User Guide

This comprehensive guide covers all aspects of using SO Campaign Manager.

Configuration System

SO Campaign Manager uses TOML configuration files to define campaigns. The configuration is structured in several sections:

Campaign Section

The main campaign section defines global settings:

[campaign]
deadline = "2d"  # Campaign deadline (supports: "1d", "2h", "30m", etc.)

[campaign.resources]
nodes = 4              # Number of compute nodes
cores-per-node = 112   # CPU cores per node

Workflow Sections

Each workflow type has its own section. Currently supported workflows:

  • ml-mapmaking - Maximum likelihood mapmaking

  • sat-sims - SAT observation simulation

  • power-spectra - Power spectrum estimation (PSpipe)

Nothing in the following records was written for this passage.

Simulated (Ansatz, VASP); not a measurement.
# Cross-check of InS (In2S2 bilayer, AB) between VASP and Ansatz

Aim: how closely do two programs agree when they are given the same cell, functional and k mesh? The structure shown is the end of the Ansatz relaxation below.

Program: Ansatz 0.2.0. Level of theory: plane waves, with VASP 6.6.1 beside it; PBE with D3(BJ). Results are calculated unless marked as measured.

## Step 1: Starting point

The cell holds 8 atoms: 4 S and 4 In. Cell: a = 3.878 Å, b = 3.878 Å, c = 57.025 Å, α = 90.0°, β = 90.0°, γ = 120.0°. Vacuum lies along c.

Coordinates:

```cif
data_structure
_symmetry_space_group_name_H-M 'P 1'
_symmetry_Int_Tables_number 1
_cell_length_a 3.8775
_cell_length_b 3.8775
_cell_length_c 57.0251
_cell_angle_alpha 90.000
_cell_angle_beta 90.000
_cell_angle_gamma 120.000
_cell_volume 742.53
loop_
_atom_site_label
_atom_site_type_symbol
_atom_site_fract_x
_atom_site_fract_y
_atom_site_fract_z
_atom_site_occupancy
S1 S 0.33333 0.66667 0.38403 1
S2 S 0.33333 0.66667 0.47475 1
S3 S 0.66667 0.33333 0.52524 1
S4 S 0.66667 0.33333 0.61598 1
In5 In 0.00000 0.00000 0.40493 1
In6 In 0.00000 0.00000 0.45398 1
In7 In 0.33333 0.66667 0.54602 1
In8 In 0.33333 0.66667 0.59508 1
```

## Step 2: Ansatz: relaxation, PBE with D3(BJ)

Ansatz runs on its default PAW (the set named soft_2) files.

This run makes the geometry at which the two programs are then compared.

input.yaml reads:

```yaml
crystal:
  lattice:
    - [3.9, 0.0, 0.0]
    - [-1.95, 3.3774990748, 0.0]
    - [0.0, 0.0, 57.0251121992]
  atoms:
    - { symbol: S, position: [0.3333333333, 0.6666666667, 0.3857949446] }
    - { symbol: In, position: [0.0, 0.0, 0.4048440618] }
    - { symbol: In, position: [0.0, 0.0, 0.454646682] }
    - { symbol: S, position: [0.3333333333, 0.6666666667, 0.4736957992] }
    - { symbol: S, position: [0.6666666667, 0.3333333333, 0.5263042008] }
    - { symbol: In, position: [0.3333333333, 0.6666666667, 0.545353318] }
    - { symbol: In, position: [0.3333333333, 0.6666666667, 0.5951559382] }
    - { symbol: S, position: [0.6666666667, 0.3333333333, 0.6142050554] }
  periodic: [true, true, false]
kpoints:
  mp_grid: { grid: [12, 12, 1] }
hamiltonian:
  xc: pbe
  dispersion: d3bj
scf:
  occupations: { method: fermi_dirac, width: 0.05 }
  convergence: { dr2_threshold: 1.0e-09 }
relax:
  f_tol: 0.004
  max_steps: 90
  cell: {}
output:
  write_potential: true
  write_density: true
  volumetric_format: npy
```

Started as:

  • ml-null-tests.mission-tests - Time-split null tests

  • ml-null-tests.wafer-tests - Detector wafer split null tests

  • ml-null-tests.direction-tests - Scan direction split null tests

  • ml-null-tests.pwv-tests - Precipitable water vapour split null tests

  • ml-null-tests.day-night-tests - Day/night split null tests

  • ml-null-tests.moonrise-set-tests - Moon rise/set split null tests

  • ml-null-tests.elevation-tests - Telescope elevation split null tests

  • ml-null-tests.sun-close-tests - Sun proximity split null tests

  • ml-null-tests.moon-close-tests - Moon proximity split null tests

Example ML Mapmaking Configuration:

[campaign.ml-mapmaking]
context = "file:///path/to/context.yaml"
area = "file:///path/to/area.fits"
output_dir = "/path/to/output"
bands = "f090"
wafer = "ws0"
comps = "TQU"
maxiter = 10
query = "obs_id='1575600533.1575611468.ar5_1'"
tiled = 1
site = "act"

[campaign.ml-mapmaking.resources]
ranks = 1
threads = 32
memory = "80000"  # Memory in MB
runtime = "80000" # Runtime in seconds

[campaign.ml-mapmaking.environment]
MOBY2_TOD_STAGING_PATH = "/tmp/"
DOT_MOBY2 = "/path/to/act_dot_moby2"
SOTODLIB_SITECONFIG = "/path/to/site.yaml"

Resource Management

Computing Resources

Define the target computing resource:

resource = Resource(
    name="tiger3",                # Resource identifier
    nodes=4,                      # Available nodes
    cores_per_node=112,           # Cores per node
    memory_per_node=100000000,    # Memory per node (bytes)
    default_queue="tiger-test",   # SLURM queue
    maximum_walltime=3600000      # Max walltime (seconds)
)

Resource Allocation

Each workflow can specify its resource requirements:

  • ranks: Number of MPI ranks

  • threads: Number of OpenMP threads

  • memory: Memory requirement (MB)

  • runtime: Expected runtime (seconds)

The campaign manager automatically:

  1. Calculates total resource needs

  2. Optimizes job allocation

  3. Submits to appropriate SLURM queues

Workflow Types

ML Mapmaking Workflow

Maximum likelihood mapmaking for creating maps from time-ordered data.

Required Parameters:

  • context: Path to context file

  • area: Path to area definition file

  • output_dir: Output directory

  • bands: Frequency bands (e.g., “f090”, “f150”)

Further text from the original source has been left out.